I sent it through mastering and it still came back too noisy. I applied moderate, simple noise reduction 8, 6, 6 and it passes ACX conformance. First three readings and sentence 2/3 down.

Screen Shot 2019-02-03 at 17.36.01.png

Depending on what voicemeeter sounds like, that may be all you need. It has to be subtle enough so ACX Human Quality Control can’t find it. They hate “Processing.”

In my opinion, it’s too sharp and crisp. It’s very hissy and it’s emphasizing every little mouth tick. There are tools for that, but that’s theater and I’m less competent there. Others will post.

No, that’s not normal and I’d be reaching for a wool sock to pull over the microphone, but I know a sock won’t fit over a Snowball.

The mastered version should sound exactly like you except maybe very slightly louder. That’s the idea of the tools. They sound natural.

I’ve used a Snowball and it didn’t have a harsh, crisp sound. Something else is happening.


I made a correction called “WoolSock.” It’s a plugin setting for Effect > Equalizer.

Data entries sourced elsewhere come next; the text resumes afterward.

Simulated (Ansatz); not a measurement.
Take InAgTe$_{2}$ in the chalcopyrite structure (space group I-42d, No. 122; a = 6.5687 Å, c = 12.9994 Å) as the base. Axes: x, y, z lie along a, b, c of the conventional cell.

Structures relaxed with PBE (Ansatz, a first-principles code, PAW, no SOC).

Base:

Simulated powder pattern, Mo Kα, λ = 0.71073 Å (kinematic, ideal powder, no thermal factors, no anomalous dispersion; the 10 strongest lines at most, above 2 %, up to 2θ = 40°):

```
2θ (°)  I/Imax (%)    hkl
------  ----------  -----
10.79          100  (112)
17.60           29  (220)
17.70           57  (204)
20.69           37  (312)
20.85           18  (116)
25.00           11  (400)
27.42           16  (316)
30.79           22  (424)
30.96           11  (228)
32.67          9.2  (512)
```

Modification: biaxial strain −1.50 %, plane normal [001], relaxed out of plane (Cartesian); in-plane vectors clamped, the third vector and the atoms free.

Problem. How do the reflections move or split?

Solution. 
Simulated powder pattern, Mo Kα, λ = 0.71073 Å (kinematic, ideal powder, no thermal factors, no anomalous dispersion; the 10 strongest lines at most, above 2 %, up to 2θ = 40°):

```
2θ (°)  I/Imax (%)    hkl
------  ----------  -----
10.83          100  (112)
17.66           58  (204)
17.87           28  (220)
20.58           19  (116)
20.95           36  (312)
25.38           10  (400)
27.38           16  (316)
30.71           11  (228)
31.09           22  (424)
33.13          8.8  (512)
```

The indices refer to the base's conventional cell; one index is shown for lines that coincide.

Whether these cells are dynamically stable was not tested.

Play the last two sound clips and see if you can find the differences. The second one should be less “essy.”

We’ll take you through how to apply all these tools and what they do.

How are you listening? I have a good quality music sound system that does tend toward gentle crispness. So getting it to sound harsh is saying something.


Are these tools you’re using accessible to me? I’m sure the sharpness is coming from the settings I have on Voicemeeter and can be adjusted, though I may have to learn how to ‘hear’ it. Next, I have to actually read that Voicemeeter manual.

I’ll shop for a mic cover. There are lots on Amazon. Should I get furry or foam? The product description for the foam is talking more about reducing plosives.

Thanks so much for the encouragement about having a voice that can tell a story. I think it will be very satisfying getting to ‘perform’ what I’ve written.

Will it be better to leave the final noise reduction for post-production?

I need to test this without the ridiculous plastic plate I’m having to wear while I wait for a dental implant to take root. That may be a lot of the problem. Damn thing makes me lisp. Or should I say, lithp?

Thanks for running the sample through that filter. I’m not hearing the change though. I don’t know if it’s something learnable, or something that’s just not happening with my hearing.

I re-recorded that sample, this time without that hard plastic plate in my mouth, and the settings on Voicemeeter set more towards a mellower bass. It’s attached.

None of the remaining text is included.